===========
Quick Start
===========

Data Flow is a hosted Apache Spark server. It is quick to start, and can scale to handle large datasets in parallel. ADS provides a convenient API for creating and maintaining workloads on Data Flow.

Submit a Toy Python Script to Data Flow
=======================================

From a Python Environment
-------------------------

Submit a python script to Data Flow entirely from your python environment. 
The following snippet uses a toy python script that prints "Hello World" 
followed by the spark version, 3.2.1.

.. code-block:: python

    from ads.jobs import DataFlow, Job, DataFlowRuntime
    from uuid import uuid4
    import os
    import tempfile

    SCRIPT_CONTENT = """
    import pyspark

    def main():
        print("Hello World")
        print("Spark version is", pyspark.__version__)

    if __name__ == "__main__":
        main()
    """

    with tempfile.TemporaryDirectory() as td:
        with open(os.path.join(td, "script.py"), "w") as f:
            f.write(SCRIPT_CONTENT)
        name = f"dataflow-app-{str(uuid4())}"
        dataflow_configs = (
            DataFlow()
            .with_compartment_id("oci.xx.<compartment_id>")
            .with_logs_bucket_uri("oci://<mybucket>@<mynamespace>/<dataflow-logs-prefix>")
            .with_driver_shape("VM.Standard.E4.Flex")
            .with_driver_shape_config(ocpus=2, memory_in_gbs=32)
            .with_executor_shape("VM.Standard.E4.Flex")
            .with_executor_shape_config(ocpus=4, memory_in_gbs=64)
            .with_spark_version("3.2.1")
            .with_defined_tag(
                **{"Oracle-Tags": {"CreatedBy": "test_name@oracle.com"}}
            )
            .with_freeform_tag(test_freeform_key="test_freeform_value")
        )
        runtime_config = (
            DataFlowRuntime()
            .with_script_uri(os.path.join(td, "script.py"))
            .with_script_bucket("oci://<mybucket>@<mynamespace>/<subdir_to_put_and_get_script>")
        )
        df = Job(name=name, infrastructure=dataflow_configs, runtime=runtime_config)
        df.create()
        df_run = df.run()

From the Command Line
---------------------

The same result can be achieved from the command line using ``ads CLI`` and a yaml file.

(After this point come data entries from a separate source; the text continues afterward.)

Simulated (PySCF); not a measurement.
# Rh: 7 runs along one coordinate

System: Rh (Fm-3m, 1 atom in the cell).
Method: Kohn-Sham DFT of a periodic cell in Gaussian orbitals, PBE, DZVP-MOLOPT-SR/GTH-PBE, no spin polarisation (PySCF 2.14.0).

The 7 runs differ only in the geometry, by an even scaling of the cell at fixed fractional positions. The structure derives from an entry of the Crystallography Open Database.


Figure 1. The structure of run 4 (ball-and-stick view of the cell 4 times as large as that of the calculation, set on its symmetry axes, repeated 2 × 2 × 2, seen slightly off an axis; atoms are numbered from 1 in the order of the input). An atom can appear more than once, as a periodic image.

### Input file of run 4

Assuming you have the following two files written in your current directory as ``script.py`` and ``dataflow.yaml`` respectively:


.. code-block:: python

    # script.py
    import pyspark
    def main():
        print("Hello World")
        print("Spark version is", pyspark.__version__)
    if __name__ == "__main__":
        main()


.. code-block:: yaml

    # dataflow.yaml
    kind: job
    spec:
        name: dataflow-app-<uuid>
        infrastructure:
            kind: infrastructure
            spec:
                compartmentId: oci.xx.<compartment_id>
                logsBucketUri: oci://<mybucket>@<mynamespace>/<dataflow-logs-prefix>
                driverShape: VM.Standard.E4.Flex
                driverShapeConfig:
                  ocpus: 2
                  memory_in_gbs: 32
                executorShape: VM.Standard.E4.Flex
                executorShapeConfig:
                  ocpus: 4
                  memory_in_gbs: 64
                sparkVersion: 3.2.1
                numExecutors: 1
                definedTags:
                  Oracle-Tags:
                    CreatedBy: test_name@oracle.com
                freeformTags:
                  test_freeform_key: test_freeform_value
            type: dataFlow
        runtime:
            kind: runtime
            spec:
                scriptUri: script.py
                scriptBucket: oci://<mybucket>@<mynamespace>/<subdir_to_put_and_get_script>


.. code-block:: shell

    ads jobs run -f dataflow.yaml


Real Data Flow Example with Conda Environment
=============================================

From PySpark v3.0.0 and onwards, Data Flow allows a published conda environment as the `Spark runtime environment <https://spark.apache.org/docs/latest/api/python/user_guide/python_packaging.html#using-conda>`_ when built with `ADS`. Data Flow supports published conda environments only. Conda packs are tar'd conda environments. When you publish your own conda packs to object storage, ensure that the Data Flow Resource has access to read the object or bucket.
Below is a more built-out example using conda packs:

From a Python Environment
-------------------------

.. code-block:: python

    from ads.jobs import DataFlow, Job, DataFlowRuntime
    from uuid import uuid4
    import os
    import tempfile

    with tempfile.TemporaryDirectory() as td:
        with open(os.path.join(td, "script.py"), "w") as f:
            f.write(
    '''
    from pyspark.sql import SparkSession
    import click

    @click.command()
    @click.argument("app_name")
    @click.option(
        "--limit", "-l", help="max number of row to print", default=10, required=False
    )
    @click.option("--verbose", "-v", help="print out result in verbose mode", is_flag=True)
    def main(app_name, limit, verbose):
        Create a Spark session
        spark = SparkSession.builder.appName(app_name).getOrCreate()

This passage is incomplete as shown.